“Neely Bruce’s importance in contemporary American music has never been sufficiently recognized. With this release Mode continues to consolidate its position as one of the most important labels specializing in contemporary music: it’s another impeccably produced release. Mode seems unable to go wrong. Bruce’s art ranges from the most difficult and virtuosic contemporary writing to simple tonality, and moves from one idiom to the other effortlessly and convincingly–something hardly anyone can do without sounding forced. Bruce seems equally at home in every style he uses. The Electric Phoenix, if you haven’t heard, are the best at what they do. This is one of the most significant releases to come my way in quite a while.”
—Taylor, American Record Guide
“Teaming the contemporary American composer with one of England’s most accomplished vocal ensembles of modern repertoire, Electric Phoenix, forms this beautiful recording of literature set to music. Eerie, humorous, and rhapsodic at times, Bruce’s interpretive music pairs a wide range of brilliant sonic textures with evocative text, marvelously realized through electronic manipulation.”

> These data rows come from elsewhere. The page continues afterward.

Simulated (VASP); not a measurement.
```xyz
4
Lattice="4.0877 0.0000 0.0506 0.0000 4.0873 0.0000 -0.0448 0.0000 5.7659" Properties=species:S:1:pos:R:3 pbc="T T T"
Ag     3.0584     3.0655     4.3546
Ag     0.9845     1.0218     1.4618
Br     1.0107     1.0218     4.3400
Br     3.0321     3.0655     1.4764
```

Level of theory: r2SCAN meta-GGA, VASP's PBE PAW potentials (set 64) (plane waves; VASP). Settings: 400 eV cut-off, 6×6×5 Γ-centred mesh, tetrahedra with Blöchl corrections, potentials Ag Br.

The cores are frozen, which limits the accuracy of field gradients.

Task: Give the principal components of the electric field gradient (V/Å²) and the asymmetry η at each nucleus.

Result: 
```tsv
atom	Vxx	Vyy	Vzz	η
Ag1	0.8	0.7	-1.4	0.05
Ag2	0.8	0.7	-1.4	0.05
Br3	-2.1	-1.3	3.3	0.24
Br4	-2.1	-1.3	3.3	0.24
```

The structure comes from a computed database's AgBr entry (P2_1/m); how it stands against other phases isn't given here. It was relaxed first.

—Brooke Wentz, New York Review of Records
“Neely Bruce’s The Plague of 1982, an eclectic rock cantata ostensibly dramatizing in Decameron-style Florence’s 14th century bubonic plague, appears to have been the earliest large-scale musical work about AIDS, pre-Diamanda. The performers and dedicatees are England’s astonishing Electric Phoenix ensemble, a vocal quartet of dynamic personalities–the Manhattan Transfer of the avant-garde. Worth hearing in any repertoire, their uninhibited precision will perk your ears up from the first zinging chord. A MINUS.”
—Kyle Gann, The Village Voice
“The Electric Phoenix is a worthy vehicle for Bruce’s unusual, often fascinating works. The Plague is a 40-minute musical theater piece with texts from Boccaccio, the Bible and Bruce himself, and musical motifs ranging from madrigals to The Rock Island Line. A rock ensemble plays parts of Zappa-like complexity, while the singers tell the story of hysteria that comes with a plague; there’s a surprising amount of humor (mostly black, of course) in the piece. Let’s hope that Bruce gets to record more of his 500 compositions.”